The life of this criminal lunatic has been described so often, with so much journalistic horror, that I hesitate to offer the plain matter-of-fact comments of a doctor upon it.

In order to understand the Russia of the last few centuries, we must first of all glance at Russian history. Under the brutal yoke of the Mongols the Russians learned the worst extremes of cruelty to which the vanquished in an Oriental country must submit; for, their country laid waste by civil war and devastated by the Tartars, the whole people were familiar with bloodshed, misery and cruelty. A man’s children were his slaves, whom he could sell four times, and his wife and family lay under a sterner rule of fatherhood than ever obtained even in Rome or in Asia. Prisoners of war had to sell themselves as slaves lest they starve.
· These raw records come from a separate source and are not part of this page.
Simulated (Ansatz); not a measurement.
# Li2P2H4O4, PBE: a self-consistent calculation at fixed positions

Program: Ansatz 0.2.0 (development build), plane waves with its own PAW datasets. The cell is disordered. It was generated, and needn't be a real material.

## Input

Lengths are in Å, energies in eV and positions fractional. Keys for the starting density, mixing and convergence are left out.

Ivan was born in 1530, son of Vassili Ivanovitch and Helena Glinska. One of his brothers was an imbecile, and his father was sullen, changeable, and savagely ferocious.

When Ivan was three years of age his father died, and, under the regency of his mother his education in vice began; indeed, it seems to have been prodigious. Although Helena seems to have done her best to protect him, he was encouraged by courtiers to yield to every form of self-indulgent vice that is possible to a young man. He used to watch with delight his dogs as they fell upon prisoners whom he had had thrown to them; and was constantly suspicious of the Boyars, or aristocrats, whom he suspected to have organised conspiracies against him. It is said that they used to organise their conspiracies either in the name of Ivan or of his mother; and they were opposed by their natural enemies, the trading classes. Hence it was that Ivan conceived a violent hatred and terror of the Boyars, and an equally foolish trust in the merchants. He had to suffer many indignities, and saw his favourites murdered before his eyes. Ivan struck back, until at last he captured one Shousky, last of the Boyars, and gleefully threw him to the dogs from the balcony whence he had often seen his prisoners eaten. A great fire broke out in Moscow in 1547, when Ivan was seventeen years old; seventeen hundred people perished in the flames. The populace rose in fury, accusing his grandmother and her sons of setting Moscow ablaze. Being a good grandson Ivan acted with vigour; he did not try to ascertain how far the old lady and his uncles were guilty, but incontinently seized upon the ringleaders of the people and put them to death as they deserved. In the midst of the pother a monk—one Sylvester—appeared. He seems to have been like one of those Oriental prophets who are said to have dared to tell the truth to kings. Bravely facing Ivan, he foretold the future in many visions and dreams; and warned Ivan that it was owing to his own misdeeds that Russia was suffering such tragic torments.

For some reason Ivan spared him, called together a synod of priests and other intelligentsia of Russia and asked for its aid in the government. Flattered, the synod drew up rules for its ruler; and the next ten years are pictured to us—possibly by friends of the synod—as a veritable quinquennium Neronis; though the period was longer than Nero’s. There was good government and outward prosperity; the army was reformed; a new code of laws was devised; a printing press was established; Archangel was founded; trade with England was set afoot through the White Sea; by victories in Livonia the frontier was pushed towards the Baltic; fortresses against the Tartars were established in the Crimea; and the Turks were driven back. In these wars Ivan IV showed himself to be a great and able general; a worthy predecessor of that Peter the Great who was soon to come after him.

But this was too good to last. In 1552 his wife died: Anastasia, first of the Romanoffs, the woman, as it would now seem, who saved Russia by protecting the Tsar from harpies. Ivan was heart-broken. He suspected her to have been poisoned, as every sudden death in the sixteenth century was attributed to poison; and from a little village near Moscow he wrote a violent letter, accusing the Boyars both of poisoning his Anastasia and of misgoverning Russia during his minority. He concluded by threatening that God called him to abandon the ungrateful people, who were unworthy of such love as his.

This threw Russia into a panic. “How shall we get on without our ruler?” they asked. “Who will defend us against our enemies? What will the sheep do without their shepherd?”

Evidently Ivan was a politician of no mean order; he knew his Russia. Touched by the weeping of the herd, he returned to his subjects. But how changed an Ivan! Formerly he had been a splendid man physically, tall, broad-shouldered, with hawk nose and eagle eyes; a true tsar of the dynasty of Rurik; fit leader of the great Russian people. On his return to his loving people he was suddenly become thin and wasted; his hair was falling; his skin was dull; his eyes had lost their brilliance; physical degeneration had already set in.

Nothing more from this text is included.